Hot Cast Bronze Process
All of our bronze sculptures are genuine bronze metal made using the hot cast method.
The difference between the hot cast and the cold cast method
It’s actually very simple.
Hot cast is metal and cold cast is resin.
With Hot cast sculptures (like all of ours) the sculpture is actually made of molten metal. Cold cast bronze is made from a polyester resin blended with bronze powder for colouring so they are not actually bronze at all and should not be allowed to be called bronze as this causes the consumer considerable confusion.
Of course cold cast bronze sculptures are plastic based and far cheaper to produce but they are not bronze. All of our bronze statues are real bronze and as we supply direct from the manufacturer we offer exceptional prices that are often similar in price to the vastly inferior cold cast method.
The hot cast method of bronze sculpting
Bronze does not occur naturally, it is in fact a combination of copper and tin. It combines to create a very hard and long lasting material that has been used as far back as 3000BC. The methods used today to create a genuine bronze sculpture remain much the same as it did then!
Bronze sculpting is known as the lost wax method. It is a many stage process that is labour intensive and time consuming. That is also why bronze sculptures are usually far more expensive than the cold cast resin substitutes.
The original sculpture is made from a hard material, this could be wax, clay or even plastic.
A mould is made of rubber that exactly replicates the original sculpture so duplicates can be made.
Moulten wax is then poured into the mould to form an exact wax copy of the sculpture and this can then be hand finished to remove any imperfections
The wax copy is then coated with ceramic.
This takes several days and many layers are added and then kiln fired to harden.
This process also melts the wax and that is why it is called the lost wax process. What you have then is a ceramic mould that the molten bronze can now be added to.
The molten bronze is poured into the cavity and allowed to set.

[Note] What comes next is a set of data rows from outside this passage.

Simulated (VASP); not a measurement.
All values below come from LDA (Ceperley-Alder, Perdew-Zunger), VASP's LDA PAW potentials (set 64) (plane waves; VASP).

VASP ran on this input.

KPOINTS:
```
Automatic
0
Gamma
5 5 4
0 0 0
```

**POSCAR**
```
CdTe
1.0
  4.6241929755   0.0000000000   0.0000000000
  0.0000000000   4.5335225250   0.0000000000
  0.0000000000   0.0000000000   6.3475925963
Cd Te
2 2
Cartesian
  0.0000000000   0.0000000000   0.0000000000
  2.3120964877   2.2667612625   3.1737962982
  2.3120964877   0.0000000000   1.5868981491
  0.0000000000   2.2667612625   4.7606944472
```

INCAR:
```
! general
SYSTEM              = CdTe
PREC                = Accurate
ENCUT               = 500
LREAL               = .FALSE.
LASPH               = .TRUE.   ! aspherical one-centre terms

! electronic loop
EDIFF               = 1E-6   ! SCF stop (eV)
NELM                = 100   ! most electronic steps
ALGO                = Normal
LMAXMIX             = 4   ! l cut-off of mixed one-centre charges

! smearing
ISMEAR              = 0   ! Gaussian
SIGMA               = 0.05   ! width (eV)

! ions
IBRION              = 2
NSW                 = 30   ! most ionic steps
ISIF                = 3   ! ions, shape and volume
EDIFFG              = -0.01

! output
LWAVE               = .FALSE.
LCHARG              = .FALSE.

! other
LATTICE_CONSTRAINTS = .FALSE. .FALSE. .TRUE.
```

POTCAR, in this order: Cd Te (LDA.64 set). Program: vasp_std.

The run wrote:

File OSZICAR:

When fully set the outer ceramic shell is broken to reveal the bronze sculpture. The bronze sculpture is then hand finished by sanding, sand blasting and polishing to reveal an exact copy of the original.
Finally a patina finish is created by using chemicals and then heated to bring colour and shading to the sculpture.
All of this is completed by hand
There are no machines used in this process, just the keen eye of the bronze craftsmen.
Finally it is ready to grace your home and with a little care and attention will last several lifetimes.